West Africa Rising: Mobile-phone banking making slow but steady inroads

Service providers are looking to introduce banking by phone, which revolutionized Kenya, to western Africa. But the lack of a dominant, single provider poses new challenges.

Mike Hutchings/Reuters
Staff from South Africa's Standard Bank show a newly signed client how to use mobile phone banking in South Africa. Various providers are attempting to expand mobile banking into West Africa.

West Africa Rising is a weekly look at business, investment, and development trends.

Mobile banking, which has already revolutionized the economy of Kenya, is starting to make serious inroads in West Africa, where mobile phones are ubiquitous but bank accounts are scarce.

Hoping to emulate the blockbuster success of their counterparts further east, new providers are springing up from Senegal to Cameroon, offering customers in one of the poorest corners of the world the chance to send and receive money via text message for relatively small fees. But the mobile sector in West Africa is different than it is in Kenya, and mobile banking operators here are being forced to adapt to stay alive.
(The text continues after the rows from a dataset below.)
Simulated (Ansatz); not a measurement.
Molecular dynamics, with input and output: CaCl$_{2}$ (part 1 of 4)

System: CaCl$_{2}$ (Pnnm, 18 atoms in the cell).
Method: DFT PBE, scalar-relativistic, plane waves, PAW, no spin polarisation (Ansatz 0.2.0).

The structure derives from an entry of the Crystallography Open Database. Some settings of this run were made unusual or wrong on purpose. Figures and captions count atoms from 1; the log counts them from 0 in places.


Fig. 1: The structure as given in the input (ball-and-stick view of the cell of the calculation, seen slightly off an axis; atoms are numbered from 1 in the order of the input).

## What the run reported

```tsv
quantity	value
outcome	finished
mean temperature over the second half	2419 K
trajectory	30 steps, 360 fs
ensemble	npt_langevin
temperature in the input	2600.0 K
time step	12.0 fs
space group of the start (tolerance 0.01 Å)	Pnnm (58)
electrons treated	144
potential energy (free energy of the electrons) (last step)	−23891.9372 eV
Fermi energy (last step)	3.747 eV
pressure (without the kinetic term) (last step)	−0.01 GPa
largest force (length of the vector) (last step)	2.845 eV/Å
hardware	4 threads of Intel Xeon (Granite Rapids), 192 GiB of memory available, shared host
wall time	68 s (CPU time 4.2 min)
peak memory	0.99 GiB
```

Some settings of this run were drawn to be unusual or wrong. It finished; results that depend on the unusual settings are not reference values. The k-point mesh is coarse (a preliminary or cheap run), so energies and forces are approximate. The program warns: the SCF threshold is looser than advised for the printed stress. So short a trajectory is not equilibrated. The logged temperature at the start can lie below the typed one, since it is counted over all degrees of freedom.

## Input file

In Kenya, Safaricom dominates the mobile phone market, with more than 12 million subscribers and a 72 percent market share. The company’s mobile banking service, M-Pesa, which was launched in 2007 and is available only to Safaricom customers, hosted more than $8 billion in transfers last year.

Here in West Africa, multiple providers vie for customers’ loyalty within each country, making the sector much more competitive. Some of those providers – like Vodafone in Ghana, Orange in Ivory Coast, and Airtel in Sierra Leone – now allow their customers to transfer money to other phones within the same network.

But most West Africans are likely to have friends and relatives who use a different phone network than their own, so such services might not meet their needs. That gap opens the door for a very different type of mobile banking provider: the so-called “network-agnostic” or “network-neutral” service, which operates across the mobile phone landscape.

In Sierra Leone, a little company called Splash is one such provider, offering money transfer services to customers of all three of the country’s major mobile networks. But nearly two years after its launch, Splash has just 55,000 subscribers and 10,000 active users. That’s much fewer than the company had predicted.

The company “went through some growing pains,” admits Daniel Osei-Entwi, Splash’s managing director and one of its initial investors.

“We were a no-name brand – we’d just come onto the market – and we asked people to trust us with their money. That didn’t happen as quickly as we thought,” he says.

Other network-agnostic providers – like Obopay in Senegal and TxtNpay in Ghana – have faced similar challenges, says Mr. Osei-Entwi. But he notes that similar companies in Zambia and South Africa have turned a profit after several years of slowly growing their networks.

So now Splash is working to build consumer trust by setting up partnerships with local banks and retailers. The strategy seems to be working; the company has doubled its monthly transfer volume in just five months.

But they’re still a long way from Safaricom-like market dominance, and it’s not clear they’ll ever get there.

“Mobile money is a low-value, high-volume business which best fits the business strategy of a mobile network operator,” says Emmanuel Okoegwale, the principal associate of Mobile Money Africa, a Nigerian-based online resource for the continent’s mobile banking sector. “Network-agnostic mobile-money providers will have to develop [their] network from scratch.”

Splash may still be small, but it’s won some loyal fans in Sierra Leone. One of them is Claudio Scotto, the CEO of Africa Felix Juice, a juice-processing company based outside Freetown, the country’s capital. Mr. Scotto estimates that between 40 percent and 50 percent of all of the money that his company transfers goes via Splash.

“It’s the cheapest, quickest, and best way to send money around,” he says.